The 14th issue of Vertigo’s relaunch of the Lucifer comic book series is notable for two reasons.
First, it marks the start of a new story arc. The previous issue (which we have reviewed before) was a holiday special that serves as a much needed break after Lucifer and his cohorts have finally solved the mystery of who killed God (addressed in our review of the first issue here). It turns out that it was not so much a murder as it is a suicide, with God destroying himself so that he can be reborn. (The trouble with this is that this God 2.0 seems to be more in line with the Old Testament version of God – vengeful, aggressive, and autocratic.)

Only the timely intervention of the half-human/half-angel character Ellaine Belloc (who took over as the God of this creation in the pages of the original Lucifer series) saved Earth from being wiped out. Ellaine preferred to stay neutral, but thanks to Lucifer’s machinations, was dragged into the conflict.

With an implicit temporary ceasefire between the Host of God and Lucifer’s motley faction, issues #14 and #15 delve into what both sides are doing as they shore up their defenses and prepare for an all-out war. This boils down to God offering Lucifer’s illegitimate son a chance at revenge, and Lucifer looking for the angel Gabriel’s missing heart (which he believes to be crucial in gaining enough power to take on the Creator.)

The second reason why the 14th issue is notable is that it is the point where scribe Richard Kadrey takes over writing duties from previous author Holly Black. In our review of Lucifer #13, we criticized Mr Kadrey’s mischaracterization of Lucifer. But issues #14 and #15 show that our doubts were premature. Mr Kadrey has returned the sardonic, Machiavellian Lucifer that made the original series by writer Mike Carey so engaging.

Mr Kadrey’s depiction of Lucifer’s manipulative tendencies are best demonstrated in one scene, where Lucifer intentionally tried to coerce Gabriel into abandoning a personal mission. Lucifer says that he needs the fallen angel to do a more important task. Lucifer was unsuccessful in this and Gabriel went on to prioritize his personal task. But it was then revealed by Lucifer’s sometime consort Mazikeen that this was in fact Lucifer’s way of getting rid of Gabriel without hurting the fallen angel’s ego (Lucifer recognizing that they may need him later on).

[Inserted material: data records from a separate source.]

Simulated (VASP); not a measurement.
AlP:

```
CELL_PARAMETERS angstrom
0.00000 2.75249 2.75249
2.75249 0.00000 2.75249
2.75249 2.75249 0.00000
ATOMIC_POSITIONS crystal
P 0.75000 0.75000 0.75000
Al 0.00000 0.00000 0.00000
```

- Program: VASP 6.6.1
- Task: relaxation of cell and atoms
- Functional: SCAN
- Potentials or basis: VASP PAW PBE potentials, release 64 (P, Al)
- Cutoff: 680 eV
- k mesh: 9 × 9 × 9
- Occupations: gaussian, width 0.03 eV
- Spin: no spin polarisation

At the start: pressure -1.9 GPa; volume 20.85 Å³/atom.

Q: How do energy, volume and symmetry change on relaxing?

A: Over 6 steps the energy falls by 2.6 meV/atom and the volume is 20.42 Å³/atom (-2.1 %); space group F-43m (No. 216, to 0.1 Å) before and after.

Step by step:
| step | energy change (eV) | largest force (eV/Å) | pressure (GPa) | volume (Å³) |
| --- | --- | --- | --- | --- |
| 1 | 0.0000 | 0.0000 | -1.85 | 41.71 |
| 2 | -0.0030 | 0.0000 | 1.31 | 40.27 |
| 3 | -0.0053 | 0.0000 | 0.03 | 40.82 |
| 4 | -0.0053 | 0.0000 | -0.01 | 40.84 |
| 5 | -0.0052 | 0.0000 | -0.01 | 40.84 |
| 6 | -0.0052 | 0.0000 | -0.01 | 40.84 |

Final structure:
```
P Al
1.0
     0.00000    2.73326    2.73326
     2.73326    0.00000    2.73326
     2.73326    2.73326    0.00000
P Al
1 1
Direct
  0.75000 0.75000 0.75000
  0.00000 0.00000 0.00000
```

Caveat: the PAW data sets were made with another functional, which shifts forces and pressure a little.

This is not to say that the title is all smooth sailing in terms of quality. There are a few subpar elements to Mr Kadrey’s story. One of these comes in the form of the mage detective Arabelle, whom Lucifer has tasked with finding Gabriel’s missing heart. Arabelle, in both visuals and character history, looks like a slightly-altered and gender-swapped version of the character John Constantine from Vertigo Comics’ acclaimed series “Hellblazer”. Everything from the short, blonde hair, to the sarcastic dialogue, and right down to the trenchcoat/cigarette combo screams a female incarnation of John Constantine. We wonder whether there is a story-related reason for the similarities. If not, then this comes off as hokey and cheap, and possibly a workaround for that fact that John Constantine has been transformed in recent times from a skulking and ambiguously motivated survivor with knowledge rather than power, into a spell-chanting superhero.

All in all, however, Mr Kadrey’s first two full issues shows that “Lucifer” is in capable hands. There are a lot of future plots seeded in these two issues. The final page teases an eventual showdown between three generations of extremely powerful entities, as Lucifer arms himself in preparation for a fight with both his son and his father. The biblical grandeur of the title is back.